Wednesday, May 02, 2007

Citizendium, and the necessity of Public Domain Knowledge

There are those rare, unforgettable times when a cat gives birth to a dog. There are those even rarer times when this blog gets posted to. But it lives on, akin to some low-budget B-movie terror that just. won't. die. Apparently cosmic forces have aligned themselves once again.



Larry Sanger has launched a fork of Wikipedia called Citizendium ("sit-ih-ZEN-dee-um", apparently). (Picked up via smartmobs.) The aim of the fork is to encourage a greater role for experts in contributing to and editing the knowledge base. Larry has written an accompanying essay over at edge.org titled "Who says we know: on the new politics of knowledge". I thought some thoughts on it were relevant here, as knowledge is one of the bedrocks for participation and discussion, and is increasingly more important for political debate.



To summarise the article a little (ok, quite a lot)... Larry breaks his essay up into 4 sections: the first outlines the nature of knowledge, and the evolution of authority over knowledge (i.e. who gets to say what is knowledge); the second looks at the pros of getting both the (non-expert) "public" and experts involved in contribution; the third defines "dabblerism" and explores the difference between the "wisdom of crowds", and the necessity for experts - or at least why the former may not necessarily apply to content publishing; the final part takes issue with the moral arguments for egalitarianism put forward by wikipedia supporters, ultimately highlighting that experts are still a necessary dependency for wikipedia, and as such, should be more closely integrated.

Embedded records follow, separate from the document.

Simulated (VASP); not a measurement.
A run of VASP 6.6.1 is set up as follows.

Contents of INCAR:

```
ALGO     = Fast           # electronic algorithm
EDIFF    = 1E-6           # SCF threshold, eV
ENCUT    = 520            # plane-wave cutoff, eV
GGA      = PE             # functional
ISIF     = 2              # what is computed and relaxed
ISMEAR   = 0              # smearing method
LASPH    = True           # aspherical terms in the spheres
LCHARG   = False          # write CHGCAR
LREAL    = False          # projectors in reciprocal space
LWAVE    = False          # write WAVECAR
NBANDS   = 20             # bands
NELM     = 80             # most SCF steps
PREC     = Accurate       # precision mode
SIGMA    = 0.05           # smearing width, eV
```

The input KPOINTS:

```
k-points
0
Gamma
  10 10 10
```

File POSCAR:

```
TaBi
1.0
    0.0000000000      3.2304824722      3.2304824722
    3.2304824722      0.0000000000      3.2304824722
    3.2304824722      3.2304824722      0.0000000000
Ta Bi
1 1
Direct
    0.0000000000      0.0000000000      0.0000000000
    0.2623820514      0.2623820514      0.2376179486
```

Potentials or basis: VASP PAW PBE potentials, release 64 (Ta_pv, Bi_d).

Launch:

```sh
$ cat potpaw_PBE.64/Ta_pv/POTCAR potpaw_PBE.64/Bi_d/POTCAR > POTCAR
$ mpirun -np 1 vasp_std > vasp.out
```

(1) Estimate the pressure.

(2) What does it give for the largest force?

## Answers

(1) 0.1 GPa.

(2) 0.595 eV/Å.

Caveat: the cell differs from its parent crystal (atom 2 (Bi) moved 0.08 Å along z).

The debate is interesting to me as I'm looking a lot these days into the role of knowledge within political discussion, especially discussion of scientific matters that seeks - or is forced - to include the less expert, less formally-trained demographic. Over at the related discussion, George Dyson notes H. G. Wells' vision of a global encyclopedia, wherein the knowledge of humanity is made available to humanity. While there are differences between the version foreseen by Wells, and what's happening in Wikipedia, I think certainly the new electronic networks we now rely upon have opened up forms of knowledge assembly that weren't possible before, and it's these collections that are now shaping the structure of discussions.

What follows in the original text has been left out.